That fear is genuine and real. You know what I’m talking about if you’ve ever experienced an emotional hijacking – a sudden flare of strong emotions coming from the brain’s amygdala that derails any plans you had for a mutually satisfying outcome.
Rebecca Knight, in an article in Harvard Business Review, gives us pointers on getting what you need from the most challenging conversations to still keep relationships intact.
- Change your mindset: If you’re gearing up for a conversation you’ve labeled “difficult,” you’re more likely to feel nervous about it beforehand. Instead, try framing it in a positive way. For example, instead of giving negative performance feedback you’re going to have a constructive conversation about development. You’re not telling your boss “no,” you’re offering up an alternate solution. A difficult conversation tends to go best when you think about it as a normal discussion.
- Breathe: The calmer one is, the better one can handle difficult conversations. Take regular breaks and breathe mindfully to refocus. This technique works well in the heat of the moment. If, for example, a colleague comes to you with an issue that might lead to a hard conversation, excuse yourself — get a cup of coffee or take a brief stroll — and collect your thoughts.

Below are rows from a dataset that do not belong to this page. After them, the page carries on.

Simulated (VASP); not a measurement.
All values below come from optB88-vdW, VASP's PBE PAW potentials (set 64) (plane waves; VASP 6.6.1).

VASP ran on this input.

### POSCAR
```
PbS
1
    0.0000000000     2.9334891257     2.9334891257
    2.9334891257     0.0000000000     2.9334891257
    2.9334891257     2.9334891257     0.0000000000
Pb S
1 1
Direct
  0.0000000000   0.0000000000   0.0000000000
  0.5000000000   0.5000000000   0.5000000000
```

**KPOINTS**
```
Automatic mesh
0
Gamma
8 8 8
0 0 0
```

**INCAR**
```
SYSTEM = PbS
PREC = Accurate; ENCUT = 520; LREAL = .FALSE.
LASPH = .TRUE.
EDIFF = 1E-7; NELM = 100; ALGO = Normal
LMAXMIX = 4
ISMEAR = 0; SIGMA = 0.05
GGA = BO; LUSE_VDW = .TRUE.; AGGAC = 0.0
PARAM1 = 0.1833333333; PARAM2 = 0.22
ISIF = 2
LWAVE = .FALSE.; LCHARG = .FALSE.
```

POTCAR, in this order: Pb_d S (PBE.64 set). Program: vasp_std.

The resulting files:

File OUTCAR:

- Plan, but don’t script: To plan what you want to say, jot down notes and key points before the conversation. Drafting a script, however, is a waste of time. Your strategy for the conversation should be flexible and contain a repertoire of possible responses. Aim for language that is simple, clear, direct, and neutral.
Sometimes emotions can get the best of us, but with a little awareness and preparation, we can avoid the risk.